Newman contends that the issuance of permits for advertising signs by the Commissioner is a mandatory, ministerial act prescribed by the rules and regulations promulgated by the North Dakota Highway Corridor Board [Board] pursuant to § 24-17-09, *863 NDCC.[3] In support of this contention Newman points to § 36-02-01-04, North Dakota Administrative Code, which provides in part that "the permit license shall be supplied by the Highway Commissioner in conformance with directions adopted by the Highway Corridor Board."

It is undisputed that at the time Newman applied for the permits, the City of West Fargo was in the process of rezoning the property from commercial to agricultural. We realize a period of time is involved in the enactment and implementation of a zoning change, and during the interim period applications for permits may be submitted. However, the mere application does not always require the issuance of a permit particularly when a zoning change is in progress. Cf., Williams v. Griffin, 91 Nev. 743,542 P.2d 732 (1975) [building permits]; see generally 50 A.L.R.3d 596, 620. In this instance we believe it was proper for the Commissioner to hold in abeyance the issuance of a permit to Newman because of the pending change. In fact, the Commissioner, by not issuing the permits, may have saved the State from additional liability and expenses for the later removal of compensable signs. See, § 24-17-05, NDCC.

Additionally, we believe that Newman took the law in its own hands by erecting the signs after the permits were declined and the zoning change was completed and accepted the consequences for its actions.

Newman also contends that because § 24-17-15, NDCC, provides for appeals from adverse decisions by the Board and not by the Commissioner, there are no provisions for an appeal from a denial of a permit by the Commissioner. Therefore, Newman contends that a writ of mandamus must be issued because there is no plain, speedy, and adequate remedy available.
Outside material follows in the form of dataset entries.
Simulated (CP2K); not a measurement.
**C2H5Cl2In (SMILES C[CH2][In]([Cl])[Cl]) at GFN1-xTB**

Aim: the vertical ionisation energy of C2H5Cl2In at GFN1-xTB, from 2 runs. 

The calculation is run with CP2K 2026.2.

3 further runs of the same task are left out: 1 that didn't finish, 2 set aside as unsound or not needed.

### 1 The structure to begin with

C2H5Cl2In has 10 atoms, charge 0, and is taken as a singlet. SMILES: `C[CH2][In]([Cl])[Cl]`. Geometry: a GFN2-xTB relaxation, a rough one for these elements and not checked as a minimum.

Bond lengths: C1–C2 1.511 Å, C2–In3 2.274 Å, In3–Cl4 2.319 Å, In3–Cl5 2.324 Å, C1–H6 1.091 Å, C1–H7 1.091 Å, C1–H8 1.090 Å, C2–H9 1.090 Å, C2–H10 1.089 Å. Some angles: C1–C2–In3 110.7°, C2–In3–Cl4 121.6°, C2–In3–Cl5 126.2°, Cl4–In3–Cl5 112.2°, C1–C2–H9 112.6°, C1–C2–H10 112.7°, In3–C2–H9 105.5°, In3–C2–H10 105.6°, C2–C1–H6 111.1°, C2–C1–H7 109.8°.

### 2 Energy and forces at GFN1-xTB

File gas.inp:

The Board is not necessarily subject to the provisions of the Administrative Agencies Practice Act, Ch. 28-32, NDCC, relating to procedures for promulgating their internal rules or regulations. Newman Signs, Inc. v. Hjelle, 268 N.W.2d 741 (N.D.1978). However, appeals from adverse decisions by the Board are governed by some provisions of Ch. 28-32, NDCC, because § 24-17-15, NDCC, provides as follows:

"Any person, or persons, jointly and severally, aggrieved by a decision of the board under this chapter, may appeal therefrom to the district court and to the supreme court in accordance with sections 28-32-15 through 28-32-21, provided, however, that no other sections in chapter 28-32 shall be applicable to any proceedings of the board."

Section 24-17-06, NDCC, provides for the creation of the Board to perform the functions of Ch. 24-17, NDCC. Section 24-17-09(1), NDCC, allows the Board to establish suitable regulations to carry out the purposes of Ch. 24-17. Pursuant to this section, the Board has promulgated rules and regulations found in Title 36 of the North Dakota Administrative Code. Section 36-01-01-01(3) of the North Dakota Administrative Code sets out the functions of the Board and provides in part that the "Board has the authority to ... provide for the permits authorizing the erection of outdoor advertising structures adjacent to the state highway system." In Section 36-02-01-04, North Dakota Administrative Code the Board has delegated its authority to issue permits to the Commissioner. Thus, the effect of a denial of a permit by the Commissioner is a denial of a permit by the Board and the appeal provisions of § 24-17-15, NDCC, apply.

We conclude that the sequence of events leading up to this controversy indicates that there was a pending zoning change which did not give Newman a right to the permits, and that Newman had another remedy available, an appeal to the district court pursuant to § 24-17-15, NDCC. Therefore, Newman was not entitled to a writ of mandamus, and the Commissioner was entitled to a summary judgment in his favor.

*864 Additionally, we believe some observations on the procedure for an appeal are in order. The language of § 24-17-15, NDCC, specifies that only §§ 28-32-15 through 28-32-21, NDCC, are applicable to appeals from decisions of the Board under Ch. 24-17. Section 28-32-15, NDCC, provides in part as follows:

"Any party to any proceeding heard by an administrative agency, except in cases where the decision of the administrative agency is declared final by any other statute, may appeal from such decision within thirty days after notice thereof has been given, or if a rehearing has been requested as provided herein and denied, within thirty days after notice of such denial has been mailed to him ...."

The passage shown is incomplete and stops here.